Long-duration energy storage
As the world transitions to decarbonized energy systems, emerging long-duration energy storage technologies will be critical for supporting the widescale deployment of renewable energy sources. All this is closely related to battery energy storage.
How to limit the rise in global temperatures by curbing emissions of greenhouse gases? The power-generation sector has a central role to play. The sector accounts for a third of global carbon emissions, and decarbonisation of the rest of the economy vitally depends on the growing demand for renewable electricity.
Most projections suggest that in order for the world’s climate goals to be attained, the power sector needs to decarbonize fully by 2040.
And the good news is that the global power industry is making giant strides toward reducing emissions by switching from fossil-fuel-fired power generation to predominantly wind and solar photovoltaic (PV) power. However, the rising share of renewables in the power mix brings with it new challenges. Not least of these are the structural strains on existing power-generation, transmission, and distribution infrastructure.
What is LDES?
One answer, explored in a new industry report, is long-duration energy storage (LDES). The report, authored by the LDES Council. It argues that timely development of a long-duration energy-storage market with government support would enable the energy system to function smoothly with a large share of power coming from renewables, and would thus make a substantial contribution to decarbonizing the economy.

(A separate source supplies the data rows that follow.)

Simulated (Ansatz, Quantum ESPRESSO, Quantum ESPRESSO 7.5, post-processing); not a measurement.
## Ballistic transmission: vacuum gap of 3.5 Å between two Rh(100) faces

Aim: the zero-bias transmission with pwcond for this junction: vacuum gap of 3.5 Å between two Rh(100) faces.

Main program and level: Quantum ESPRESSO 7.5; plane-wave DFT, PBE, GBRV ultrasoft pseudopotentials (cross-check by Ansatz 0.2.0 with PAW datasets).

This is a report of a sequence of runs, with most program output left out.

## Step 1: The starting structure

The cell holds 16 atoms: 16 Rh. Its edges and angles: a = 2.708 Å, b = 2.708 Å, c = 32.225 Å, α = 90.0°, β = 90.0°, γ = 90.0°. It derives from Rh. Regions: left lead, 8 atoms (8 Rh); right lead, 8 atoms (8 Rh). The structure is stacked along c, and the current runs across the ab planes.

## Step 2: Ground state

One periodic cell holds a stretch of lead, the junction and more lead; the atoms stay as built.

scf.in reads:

LDES encompasses a group of conventional and novel technologies, including mechanical, thermal, electrochemical, and chemical storage, that can be deployed competitively to store energy for prolonged periods and scaled up economically to sustain electricity provision, for days or even weeks.
It offers a way of integrating and providing flexibility to the entire energy system, comprising power, heat, and other forms of energy. The various novel LDES technologies are at different levels of maturity and market readiness, they are attracting unprecedented interest from governments, utilities, and transmission operators.
Advantages of LDES
By 2040, LDES deployment could result in the avoidance of 1.5 to 2.3 Gton of CO2 equivalent per year, or around 10 to 15 percent of today’s power sector emissions.
The scale of these numbers reflects the multiple use cases for LDES technologies and the central role they can play in balancing the power system and making it more efficient. These include support for system stability, firming corporate power-purchase agreements, and optimization of energy for industries with remote or unreliable grids.
Another key benefit of LDES is that it entails low marginal costs for storing electricity: it is widely deployable and scalable; and it has relatively low lead times when compared with the upgrading of T&D grids. This makes it competitive with other forms of energy storage, and economically preferable to expensive and protracted grid upgrades.
LDES investment market
Investment in the LDES is rising fast: more than 5GW and 65 GWh of LDES capacity has been announced or is already operational.
The benefits to society of large-scale LDES deployment as solar PV and wind become the dominant sources of power are obvious. So while novel LDES technologies are still nascent, deployment could accelerate rapidly in the next few years.
This could be a highly attractive market for investors: a sizeable new industry providing 1.5 to 2.5 TW of storage capacity. The prize is within reach, and the time to seize it is now.